There is a pulsating urgency to the production, soundtrack, and editing of the documentary, reflecting the frantic energy of a time of conflict. The producers capture the culture and feel of the 1970s and 1980s to match the footage.
The story of Irish Northern Aid (aka the INA or Noraid) mirrors developments in Ireland. It is also an essential element in understanding the role that Irish America plays in shaping political progress.
Noraid was established shortly after the outbreak of conflict and a split between different wings of the Republican Movement in 1970. It drew together supporters in the US to raise funds for the dependents of internees, innocent nationalists imprisoned by the British state, and IRA prisoners.
Throughout the thirty years of conflict, it has been estimated that 24,000 Irish republicans were imprisoned, with the vast majority of those being associated with the IRA. Many had families, and with imprisonment came the loss of income and the expense of visiting jails and supporting loved ones. The contribution of Noraid, as well as other prisoner groups, was essential for these families.
Support for Noraid increased as the conflict deepened in the early 1970s. Irish America was witnessing in their homes attacks on civil rights marchers, daily violence, and events such as Bloody Sunday. They wanted to do something, and financial support for Noraid grew.
With the 1981 hunger strike, support again began to assert itself in fundraising and also political actions, with protests against British interests, lobbying US politicians to speak out in support of the prisoners, and highlighting the injustice of partition.
It was no coincidence that as Noraid became a more influential political force, the more the British and Irish governments sought to marginalise the group. Britain banned the then Noraid spokesperson Martin Galvin from entering the North of Ireland. They had also banned Sinn Féin leaders from entering Britain. A bar that was extended to the US by successive administrations (‘censorship by visa denial’). On top of that, Sinn Féin’s elected representative were subject to Thatcher’s Broadcasing Ban.
Critics wrongly claimed that Noraid was a front for IRA gun running, a claim dispelled in the documentary by the leaders of Noraid and by IRA members.
Following the hunger strikes, there was a recognition both in Ireland and the US of the potential to build political support for Irish republicanism, Sinn Féin, and Noraid. Noraid became active alongside other groups in campaigns such as the MacBride Principles.
At the 1992 New York Irish America Presidential Forum Martin Galvin of Noraid was included in a panel to question the candidates. The Irish government boycotted the event in protest. The first question of the night was from the Boston Mayor Ray Flynn seeking the appointment of a special peace envoy to the North of Ireland. Bill Clinton agreed to the proposal. Galvin later asked if the candidates would support a visa for Sinn Féin President and MP for West Belfast, Gerry Adams. Clinton said yes.

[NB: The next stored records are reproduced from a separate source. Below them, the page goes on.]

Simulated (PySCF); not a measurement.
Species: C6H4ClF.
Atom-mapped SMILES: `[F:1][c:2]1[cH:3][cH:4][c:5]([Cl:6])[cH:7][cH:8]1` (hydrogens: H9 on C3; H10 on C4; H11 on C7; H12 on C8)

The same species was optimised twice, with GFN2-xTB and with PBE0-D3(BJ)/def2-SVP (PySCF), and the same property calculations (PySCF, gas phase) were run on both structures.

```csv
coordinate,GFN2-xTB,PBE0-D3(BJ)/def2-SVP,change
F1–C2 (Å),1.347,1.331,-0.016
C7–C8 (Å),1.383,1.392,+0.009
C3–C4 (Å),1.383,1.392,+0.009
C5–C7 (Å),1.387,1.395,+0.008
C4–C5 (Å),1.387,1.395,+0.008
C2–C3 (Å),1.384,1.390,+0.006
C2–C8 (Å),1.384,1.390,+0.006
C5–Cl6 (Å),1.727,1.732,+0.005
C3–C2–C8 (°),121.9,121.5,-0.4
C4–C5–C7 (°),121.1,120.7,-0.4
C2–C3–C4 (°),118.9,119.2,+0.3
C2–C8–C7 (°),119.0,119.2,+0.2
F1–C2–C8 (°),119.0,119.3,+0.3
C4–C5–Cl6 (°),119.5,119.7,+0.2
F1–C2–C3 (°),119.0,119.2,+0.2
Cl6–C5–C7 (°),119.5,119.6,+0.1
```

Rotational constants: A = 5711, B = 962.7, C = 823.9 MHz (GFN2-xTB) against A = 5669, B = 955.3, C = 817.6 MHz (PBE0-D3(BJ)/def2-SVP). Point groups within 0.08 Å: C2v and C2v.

We had now entered a new phase in the political process. A wider coalition of Irish America would be required to ensure the promises made on the campaign trail would become policy. This included the well-documented role of Niall O’Dowd, Bruce Morrison, Bill Flynn and others that would become known in Belfast as the Connolly House Group
As president, Bill Clinton kept those commitments, and the rest, as they say, is history.
In the subsequent years, Sinn Féin leaders would engaged directly with Irish America, US political leaders, and successive administrations. They could also fundraise for the party, something that was outside the role of Noraid.
Consequently, Friends of Sinn Féin USA was established to meet these new opportunities. It opened an office in Washington (as outlined in Rita O’Hare’s memoir, Rita) and offered a direct line of communication between the party, supporters, and political leaders in the US.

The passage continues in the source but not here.